The engineer who supervised the just completed $1.5 million repairs at Wolf Trap's Filene Center, where a nine-foot crack was discovered in a steel support beam four months ago, said yesterday he could not guarantee that another mishap will not occur in very cold weather.
However, he said it was highly unlikely that the center would face a similar problem during the performing arts center's summer season, scheduled to begin June 11.
"It's very, very unlikely that there is any possibility of . . . a fracture during the summer season," said the engineer, O. Charles Guedelhoefer, during a press conference yesterday. "But until the metallurgical tests come back, I can't say definitively that it won't happen again at negative 6 or negative 7 degrees below zero."
The dramatic, two-inch-wide crack was discovered Jan. 24, days after a severe cold snap paralyzed the metropolitan area. After tests were performed at Lehigh University in Bethlehem, Pa., in February, engineers concluded that the crack was caused by a combination of factors, including cold temperatures, wind, a welding flaw and poor metallurgy.
The fissure caused the Filene Center's roof to sag visibly, and in April engineers used a hydraulic jack to boost it nearly 10 inches to its original height. Scaffolding helped buttress the roof until last month.
Yesterday, workers were readying the stage set and cleaning up the building in preparation for the season opener, which features Beverly Sills and the New York City Opera. Signs posted around the building warned: "Hard Hat Area."
The Filene Center is the centerpiece of this country's first national park for the performing arts. Officials for the Wolf Trap Foundation, which handles programming at the center, said ticket sales for the summer's 11-week season are well ahead of those in past years.
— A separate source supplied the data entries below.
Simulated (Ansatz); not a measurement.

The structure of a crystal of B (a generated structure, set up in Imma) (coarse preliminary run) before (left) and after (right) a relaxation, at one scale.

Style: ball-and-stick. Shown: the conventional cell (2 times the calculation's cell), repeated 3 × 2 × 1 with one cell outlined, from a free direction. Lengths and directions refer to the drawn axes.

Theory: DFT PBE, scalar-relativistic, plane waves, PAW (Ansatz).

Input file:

In addition to repairing and reinforcing the 130-foot-long beam where the crack was found, workers have tested, inspected and upgraded welds throughout the $18 million structure.
Guedelhoefer, a principal with the Chicago-based structural engineering firm of Raths, Raths and Johnson that was hired by the Wolf Trap Foundation to supervise repair work, said $200,000 of the $1.5 million repair bill was spent on inspections and quality control.
Guedelhoefer called the repairs "very complex" and "very successful," and said the work "greatly minimized the chance of recurrence." He said about a dozen subcontractors worked on the repairs.
Guedelhoefer said he is awaiting results on more than 100 test samples that will determine the beam and weld metallurgy -- essentially the recipe by which steel is made.
The initial repair bill will be paid in large part by the Kemper Life Insurance Co., which represents the Wolf Trap Foundation, and by some of the subcontractors who rebuilt the Filene Center after it was destroyed in a 1982 fire, Guedelhoefer said.
Guedelhoefer would not say how the costs would be divided, but he said lawsuits are likely among the various contractors and insurance firms to sort out liability.
The companies involved in the rebuilding of the center include Dewberry & Davis, the Northern Virginia architectural and engineering firm that designed the Filene Center and specified the materials used in the welding and beam; Globe Iron Construction, a Norfolk concern that fabricated the beam; Materials Testing Laboratories, also of Norfolk, which tested the welds; Bethlehem Steel of Bethlehem, Pa., the steel supplier, and G & C Construction of Vienna, the chief contractor.